Tuesday, May 15, 2012

Interesting News at Davidic-Era Archeological Site

Prof. Garfinkel with possible ancient Israelite "shrine"
Interesting finds keep coming to light at Khirbet Qeiyafa, the site of the remains of a Davidic-era city near what once was the Philistine-Israelite border.  Already this site has turned up a tenth-century BC ink-on-pottery inscription that none other than Emile Puech—a famous French scholar from the Ecole Biblique widely known for his early work on the Dead Sea Scrolls—has interpreted as a description of the rise of Saul to the kingship.

Now archeologist Yosef Garfinkel of Hebrew University is making known cultic finds from the site that shed light on religious practice at the ancient city.

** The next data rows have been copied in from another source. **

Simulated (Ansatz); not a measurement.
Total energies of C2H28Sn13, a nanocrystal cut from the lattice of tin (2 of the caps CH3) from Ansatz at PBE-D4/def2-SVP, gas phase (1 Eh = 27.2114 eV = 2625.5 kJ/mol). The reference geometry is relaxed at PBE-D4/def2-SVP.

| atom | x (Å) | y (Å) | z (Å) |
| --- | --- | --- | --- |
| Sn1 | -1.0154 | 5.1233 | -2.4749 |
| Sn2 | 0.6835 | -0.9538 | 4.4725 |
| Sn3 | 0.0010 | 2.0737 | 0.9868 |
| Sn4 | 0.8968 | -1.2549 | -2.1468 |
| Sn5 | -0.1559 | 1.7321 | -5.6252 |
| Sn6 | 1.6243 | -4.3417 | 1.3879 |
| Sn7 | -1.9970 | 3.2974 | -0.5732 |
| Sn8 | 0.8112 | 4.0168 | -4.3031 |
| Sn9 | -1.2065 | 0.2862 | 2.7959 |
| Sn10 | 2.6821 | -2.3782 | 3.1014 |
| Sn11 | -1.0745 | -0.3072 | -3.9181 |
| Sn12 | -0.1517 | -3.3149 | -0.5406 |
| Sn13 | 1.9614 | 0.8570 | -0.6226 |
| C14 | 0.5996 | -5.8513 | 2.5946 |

Don't be surprised if the cultic materials that are discovered reveal syncretism or pagan religions being practiced in an Israelite city, and don't be surprised if news articles spin the finds as "disproving" the biblical account of Israelite "monotheism."  Actually, the biblical account asserts that monotheism (I'm not going to argue the technical definition of that term—I am aware of the debate) was introduced early in Israel's history but was mostly a "minority position" through most periods of Israel's history, especially during the "Judges" period immediately preceding the monarchy.  We should expect to find religious practice at Qeiyafa that is "deviant" by biblical standards.